Last week, syndicated columnist Kathleen Parker wrote an op-ed entitled “The Power of Losing” about the trials and tribulations of the 2012 Presidential campaign. In it, she notes that the recent losses by Mitt Romney to Rick Santorum in Colorado, Minnesota, and Missouri on February 7 could actually help to successfully re-focus Romney and his campaign as he seeks the Republican nomination.
Parker asserts that Romney’s concession speech that evening was the best speech to date of his candidacy, saying it “was touching and sweet and true.” She goes on to compare other major concession speeches by Presidential candidates, like Al Gore in 2000 and John Kerry in 2004, as their best speeches of their respective campaigns.
Of course, Romney’s February 7 loss was but one step along the way, and not an ultimate concession for the final prize like that of Gore and Kerry. And that’s the point. Romney still has a chance to leverage that night’s loss.
Parker goes on to say, “The moral of the story isn’t that one must lose to win, but that one try to harness the spoils of loss for the road to victory.”
Clearly, we can apply this same “power of losing” concept to the business world. Whether for an individual senior executive at a company, or the company at large, there is nothing like losing to a competitor or suffering your company’s first quarterly loss to get the juices flowing.
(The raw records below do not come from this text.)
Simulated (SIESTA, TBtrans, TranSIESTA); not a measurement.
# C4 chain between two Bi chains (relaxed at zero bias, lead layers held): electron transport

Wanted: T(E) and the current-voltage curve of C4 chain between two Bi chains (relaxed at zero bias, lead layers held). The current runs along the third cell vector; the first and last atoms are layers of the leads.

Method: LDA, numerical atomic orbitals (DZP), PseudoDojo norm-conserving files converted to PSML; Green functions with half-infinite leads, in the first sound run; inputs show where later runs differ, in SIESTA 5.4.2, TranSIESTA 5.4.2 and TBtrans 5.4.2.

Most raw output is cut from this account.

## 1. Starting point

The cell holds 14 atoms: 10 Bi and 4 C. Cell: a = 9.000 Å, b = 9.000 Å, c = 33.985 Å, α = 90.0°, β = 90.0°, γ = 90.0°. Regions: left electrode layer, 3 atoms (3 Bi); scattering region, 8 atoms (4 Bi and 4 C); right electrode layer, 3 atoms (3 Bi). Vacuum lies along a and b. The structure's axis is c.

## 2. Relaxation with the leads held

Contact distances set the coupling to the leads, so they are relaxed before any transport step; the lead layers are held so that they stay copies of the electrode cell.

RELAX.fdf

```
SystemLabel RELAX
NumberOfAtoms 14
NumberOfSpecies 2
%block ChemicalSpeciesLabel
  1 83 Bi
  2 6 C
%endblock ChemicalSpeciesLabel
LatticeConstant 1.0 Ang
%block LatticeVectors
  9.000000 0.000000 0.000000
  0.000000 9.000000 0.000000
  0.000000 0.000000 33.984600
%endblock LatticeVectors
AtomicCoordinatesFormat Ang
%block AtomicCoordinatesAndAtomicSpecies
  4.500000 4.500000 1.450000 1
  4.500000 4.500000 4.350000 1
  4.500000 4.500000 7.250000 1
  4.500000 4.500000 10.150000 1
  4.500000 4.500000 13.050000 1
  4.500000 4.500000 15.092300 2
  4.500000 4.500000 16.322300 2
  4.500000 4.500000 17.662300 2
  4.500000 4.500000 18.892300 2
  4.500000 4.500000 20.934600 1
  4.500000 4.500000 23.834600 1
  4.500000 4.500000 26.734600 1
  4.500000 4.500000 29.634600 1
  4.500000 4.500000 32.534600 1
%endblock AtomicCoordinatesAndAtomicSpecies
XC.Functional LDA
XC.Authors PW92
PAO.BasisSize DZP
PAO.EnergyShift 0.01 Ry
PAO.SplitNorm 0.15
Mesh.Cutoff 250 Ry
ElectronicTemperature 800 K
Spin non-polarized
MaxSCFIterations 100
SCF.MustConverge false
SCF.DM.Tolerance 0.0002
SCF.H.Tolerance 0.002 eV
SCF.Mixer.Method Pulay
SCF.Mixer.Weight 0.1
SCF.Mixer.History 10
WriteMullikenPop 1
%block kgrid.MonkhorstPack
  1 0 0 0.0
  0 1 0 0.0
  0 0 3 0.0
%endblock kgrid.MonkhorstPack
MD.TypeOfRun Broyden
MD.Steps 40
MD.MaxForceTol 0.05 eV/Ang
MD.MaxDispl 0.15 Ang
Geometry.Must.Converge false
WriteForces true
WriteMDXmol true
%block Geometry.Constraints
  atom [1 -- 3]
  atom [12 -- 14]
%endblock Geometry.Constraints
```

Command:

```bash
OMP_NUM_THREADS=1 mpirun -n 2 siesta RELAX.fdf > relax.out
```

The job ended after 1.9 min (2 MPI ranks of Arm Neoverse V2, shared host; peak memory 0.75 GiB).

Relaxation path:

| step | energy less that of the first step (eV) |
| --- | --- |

But success will turn on how that executive or how that company chooses to react to that loss, and whether they are successful in summoning a renewed winning spirit to take the next hill.
Loss is inevitable at some point for anybody and any company. Prepare yourself to respond to it accordingly, and turn the power of losing to your ultimate advantage.
And, seek to harness the spoils of loss for your road to victory. It might just lead to a bit of “Hail to the Chief” for you and your company.